I've been troubleshooting a bunch of servers that have a single 10GB connection each, as when moving VMs around using cold migration, the transfer speeds are between 400-500mbit. I've got SSDs in RAID-0 for testing on all these hosts that can easily do 12GB/sec (1000MB+) reads/writes so I don't have storage as a bottleneck. Using vMotion I can get the VMs moved at around 6-7Gbit, but when using cold migration, it doesn't go further than 400-500mbit, even though it is going to the same storage, same network and same physical wire/switch/NIC. I've tested across 5 different hosts, ranging from Dell R515, to R710 and R720XD, all of them with decent RAID controllers. For some reason it seems ESXi artificiality limits the network speed for cold migration (as for testing I've got one NIC on each server and they are for both management and vMotion), as the graphs never spike up or down, it is very much flat.
I checked alreayd the virtual switches and nothing is using limits. I don't know where else to look at. Also I tested SMB traffic in between VMs hosted in different hosts, connected physically by the 10GB network and I can get 6-7Gbit on file transfers, so it mean it works for everything, but cold migration. I had this problem in the past where out of nowwhere a 1GB connection would not go faster then 300mbit for example, no matter what you do. Then out of now where it would reach 1GB speeds. No reason why!
I'm using an Intel x540-t1 PCI-e card on each server.
Server have 128GB of RAM, all fully updates firmware wise, running ESXi 5.5 build 2068190.
I've also tested Veeam using the quick migration force mode, which I suppose is similar to the fastscp client in the past. Pretty much same result, around 500mbit.
Any suggestions how to speed up cold migration?
I've updated the NIC drivers to 3.21.5, no difference at all. Still at 400-500mbit the cold migration, it doesn;t matter which host it is on, and storage is not the bottle neck as I have a bunch of very fast SSDs installed. If I do move the VM from one set of SSDs to another set, all in the same host, I get 1100MB+, but this is simply a datastore migration inside the same host, not using the network. This clearly shows it is not a storage bottleneck.
Got some more numbers, same interface is used for vMotion and cold migration (management network and vMotion on same network and NIC)
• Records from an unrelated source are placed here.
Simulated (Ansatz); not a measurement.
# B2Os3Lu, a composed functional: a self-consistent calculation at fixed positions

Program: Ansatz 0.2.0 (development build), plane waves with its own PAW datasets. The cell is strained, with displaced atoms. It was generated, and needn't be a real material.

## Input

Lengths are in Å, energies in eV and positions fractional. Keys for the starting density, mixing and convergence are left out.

Moving VMs from one host to another, first cold migration, second vMotion, moving from one host to another host, no shared storage. It moves from one data store to the other.
Check the graphs attached
We having been experiencing the same exact issue since we moved to 10Gb Nics & Switches last year. vMotion & VM to VM data transfers run close to 10Gb; cold migration or anything that uses the management network is limited to 1Gb. All settings are correct.
Anyone with any ideas?
I'm investigating the drivers, testing many different version. I may try ESXi6 next week but again, a lot of working testing something that seems so stupidly wrong by VMware.
VMware gets the open source driver from Intel and modifies it, so Intel can;t give any support.
cold migration for me doesn't even get close to 1gbit, always around 600mbit, very very very frustrating!!!